Bowdoin Students Contribute to Award Winning Plan
Story posted July 05, 2010
The Bowdoin College Environmental Studies program and its students have been acknowledged as contributors to an effort that was awarded the Association of Maine Planners "Plan of the Year."
Over a four-year period, the program and its students made contributions in the way of fellowships and community-based courses to the Sagadahoc Regional Rural Resources Initiative (SRRRI), which is the outgrowth of region-wide interest in protecting the area's "rural resources." The award was presented June 9, 2010.

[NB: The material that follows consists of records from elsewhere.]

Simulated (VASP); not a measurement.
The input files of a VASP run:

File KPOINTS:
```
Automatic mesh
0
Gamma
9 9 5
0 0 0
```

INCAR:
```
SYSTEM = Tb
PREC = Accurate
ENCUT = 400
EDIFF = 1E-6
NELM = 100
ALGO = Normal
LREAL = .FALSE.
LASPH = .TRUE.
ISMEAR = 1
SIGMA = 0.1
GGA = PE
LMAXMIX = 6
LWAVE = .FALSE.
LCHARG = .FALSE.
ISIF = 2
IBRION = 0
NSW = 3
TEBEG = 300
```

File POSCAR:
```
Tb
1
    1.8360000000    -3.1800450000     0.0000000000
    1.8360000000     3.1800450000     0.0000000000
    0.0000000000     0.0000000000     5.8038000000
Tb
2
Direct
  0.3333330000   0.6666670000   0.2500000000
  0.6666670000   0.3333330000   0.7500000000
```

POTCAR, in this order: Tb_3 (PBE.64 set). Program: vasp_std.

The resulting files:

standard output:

"The Sagadahoc region's rural areas still have large un-fragmented tracts of land where both wildlife and rural enterprises thrive," says Liz Hertz, director of land use for the State Planning Office, who received the award on behalf of the group.
"It is a rich fabric, woven together by shared resources that rarely honor municipal boundaries. However, residential development is rapidly spreading out from the service centers into the working rural areas, where land is less expensive. As farms and other large lots are divided up, the ecological functions and rural values of the area are put in jeopardy."
The project's goal was to inventory the region's rural resources and then provide communities with the tools to protect open space and natural resources so that crucial rural functions could continue to thrive.
Bowdoin students have been involved with the project from its beginning stages.
"It is a great example of how long-term student engagement can help to move these types of projects forward," says Environmental Studies Program Manager Eileen Johnson.
"One of the earliest accomplishments was by a student in the summer of 2005 who inventoried towns' data needs. A direct outcome of this study was the preparation of a successful state grant that provided resources for all of the towns to have their parcels mapped. The parcel data has been used by a number of subsequent student projects and was a critical component of the final SRRRI mapping project."
As part of summer fellowships and environmental studies courses, students mapped wildlife corridors and regional trails, developed spatial models that prioritized high value habitats, and produced data that was incorporated into the resulting maps and guidebook for towns.
Katrina Van Dusen, convener of the group and regional planner for the initiative over the last several years gives credit to the work of many Bowdoin students who contributed to the project.
"The multi-year partnership between SRRRI and Bowdoin College has been fruitful for all involved," says Van Dusen.
"Students have brought great value to the project by interviewing local leaders, helping facilitate a public visioning session, and most especially, creating a variety of maps of local and regional interest. Student GIS mapping projects have provided towns in the region critical analysis of the importance of natural resources and open spaces and have helped set land and resource protection priorities."
In March, towns within the region were given copies of the resulting maps as well as the conservation blueprint written by Van Dusen and members of the SRRRI steering committee. Jane Koopman '10 was one of the presenters at the meeting. Her research on approaches for prioritizing areas for their agricultural value is just one of a series of student projects that have built upon the SRRRI project. Her work will contribute to local land conservation work in the identification and protection of high-value agricultural lands.
"The time I spent working on the SRRRI project my senior year at Bowdoin forced me out of the academic world, and gave me the chance to interact with individuals who would directly be affected by the decisions that came out of this project," says Ben Martens '06, who worked with SRRRI staff to identify a model for sharing the results with area towns.
"This experience introduced me to the idea of community-based problem solving and prepared me well for working with small communities of fishermen on Cape Cod who are trying to protect their unique way of life in a world of increasingly complicated regulations and environmental goals."